Thirteen years after a California Supreme sentenced a native of Long Beach, California, Cole Wilkins, to 16 years to life imprisonment, he is a free man. He received the news of his freedom on Tuesday, March 10th, while sitting in Harbor Justice Center, Newport Beach.
Wilkins was serving the sentence of a second-degree murder conviction for causing the accident that killed a Los Angeles County Sheriff’s deputy, David Piquette. The accident occurred in July 2006 on the 91 Freeway in Anaheim.
The police report at the time showed that Piquette was driving to work when a stove fell off the pickup truck Wilkins was driving. The latter had stolen the item and other household goods from a construction site in Riverside County.
The deceased tried to avoid the stove and ended up crashing his car into a cement truck. He died at the scene of the accident from his wounds, and other motorists alerted Wilkins to the accident he set in motion.
The man was later arrested, charged and convicted of first-degree murder. It was reduced to second-degree murder, and in January, a three-person panel of 4th District Court of Appeal, sitting in Santa Ana, set aside the conviction as the evidence of the case did not support it.
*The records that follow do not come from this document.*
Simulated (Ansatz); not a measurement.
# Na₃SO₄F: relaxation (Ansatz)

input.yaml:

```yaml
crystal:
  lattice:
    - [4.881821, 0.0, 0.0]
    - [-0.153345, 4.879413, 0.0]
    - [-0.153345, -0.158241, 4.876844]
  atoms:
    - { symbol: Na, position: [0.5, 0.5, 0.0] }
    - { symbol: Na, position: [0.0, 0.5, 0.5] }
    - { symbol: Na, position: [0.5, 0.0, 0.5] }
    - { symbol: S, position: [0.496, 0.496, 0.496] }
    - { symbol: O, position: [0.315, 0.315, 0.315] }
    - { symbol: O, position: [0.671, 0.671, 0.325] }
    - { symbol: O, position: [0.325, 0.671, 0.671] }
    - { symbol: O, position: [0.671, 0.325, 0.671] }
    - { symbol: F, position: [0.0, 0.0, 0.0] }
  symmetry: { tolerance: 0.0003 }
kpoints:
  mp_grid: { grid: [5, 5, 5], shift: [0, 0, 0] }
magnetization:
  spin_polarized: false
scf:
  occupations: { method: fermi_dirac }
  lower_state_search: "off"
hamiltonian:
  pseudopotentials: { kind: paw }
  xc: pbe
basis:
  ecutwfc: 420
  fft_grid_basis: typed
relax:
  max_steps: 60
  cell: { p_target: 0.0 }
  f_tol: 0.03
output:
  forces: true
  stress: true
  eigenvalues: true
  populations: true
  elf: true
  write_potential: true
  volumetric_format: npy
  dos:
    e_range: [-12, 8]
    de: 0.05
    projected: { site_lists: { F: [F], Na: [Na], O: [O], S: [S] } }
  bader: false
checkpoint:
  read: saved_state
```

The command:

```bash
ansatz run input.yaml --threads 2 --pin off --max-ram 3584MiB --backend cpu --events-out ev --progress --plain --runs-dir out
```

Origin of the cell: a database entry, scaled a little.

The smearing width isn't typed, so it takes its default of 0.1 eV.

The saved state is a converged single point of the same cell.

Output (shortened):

Wilkins attorney, Sara Ross, with the Orange County Public Defender Office, uncovered new evidence that led to the decision. It turned out that a California Highway Patrol supervisor destroyed the original field report of the case that seemed to blame the deceased for the accident.
Wilkins was retried for manslaughter and sentenced to four years. The court then considered the number of years the man has spent in prison and released him on parole.